Teaching Methods / Proposed Outline
This topic is currently under discussion. Jared proposed this outline for a topic about new players (newcomers, curious cats and children), but after adding a chapter or two on teaching intermediate players it can turn into a good outline for HowToTeachGo in general.
1. The First Lesson
1.1. Which concepts are absolutely neccesary to start playing go?
1.2. Which concepts are advanced / semi-optional?
- Ko -> tapir: I never explain ko before it occurs in a game.
- Two Eyes -> tapir: When introducing living and dead shapes always put down all the stones, don't tell the learner to imagine stones which should be placed on the outside.
- Seki -> tapir: Seki is just horrible to explain. I would leave it to the first occurence in a game as well.
- Corner vs Sides vs Center -> tapir: this is one sentence to say before and once more after the first 19x19 game. But do you proceed this far in the first lesson?
1.3. Which concepts are completely optional?
- Joseki -> tapir: Never in the first lesson!
- Culture / History (optional but fun)
- Customs / Etiquette (optional and not fun for everyone)
2. Teaching Style
2.1. In which order should concepts be introduced?
tapir: A lot of concepts should be introduced when they become relevant (notoriously ko and seki). It helps the learning process and does not overburden pupils which too much dry weight to keep in mind in the beginning.

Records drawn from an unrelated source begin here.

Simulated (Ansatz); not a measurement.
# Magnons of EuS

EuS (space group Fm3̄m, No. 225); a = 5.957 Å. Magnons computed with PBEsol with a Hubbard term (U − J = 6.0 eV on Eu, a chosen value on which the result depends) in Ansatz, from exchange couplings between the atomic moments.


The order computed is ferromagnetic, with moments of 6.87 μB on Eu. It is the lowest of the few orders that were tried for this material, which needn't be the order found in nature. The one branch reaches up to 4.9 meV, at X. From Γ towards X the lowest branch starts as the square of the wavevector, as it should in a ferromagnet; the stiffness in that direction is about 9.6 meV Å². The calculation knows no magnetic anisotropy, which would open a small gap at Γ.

2.2. Should the "capture game" be used?
tapir: This depends, I wouldn't use it in a one to one setting. With lots of learners it can be a fun way to start right away without talking too much in the beginning.
2.3. How should the lesson be kept fun and interesting?
In teaching games (not reviews):
- Try not to kill large clusters of stones
- Keep the game close enough to give your opponent the idea that he can win
- Give enough handicap that your opponent does win and sees the handicap decreasing
- Play teaching games with an eye to presenting the learner with problems of an appropriate level
- Discuss big mistakes straight away and propose an alternative move and continue from there
- ALWAYS allow undo
- Remove time on the clock and let them think as much as possible
- Don't play with a clock in a face to face teaching game
- After a long sequence, go back and point out where it went wrong
- Dont finish a won game and propose to start a new one
- Admit and point out your own mistakes
with regard to interest & motivation:
Creating Conditions for Young Adolescents to Learn
Successful learning requires the following approaches:
- foster independence
- start with what they believe to be true
- make it relevant
- capture their imagination
- make it challenging
- focus on learning
- teach for understanding
- use assessment for learning
excerpt from [www.sofweb.vic.edu.au/mys/docs/conf/Conf2000.doc] (tderz)
3. Different Students
3.1. Teaching Go to Children
amadis: I would like to organize a go afternoon for children, but the idea is a bit terrifying. Any advice from people who are experienced at teaching go to kids? How would you organize such an event?
3.2. Introducing Go to Curious People
- Who may only have a few minutes
- Who may not like the game once you describe it *sigh*
3.3. How should teaching be adjusted to the student?
- How do students learn differently?
- Which parts of the game commonly confuse which classes of student?
- tapir: It is easy to confuse people with talking about eyes and liberties in the first lesson simultaneously. Maybe just talking about liberties and explaining the capture rule will do the work. Some may discover the concept of an eye themselves.
Dieter: This page has become idle. We should revive the How to teach go pages in general.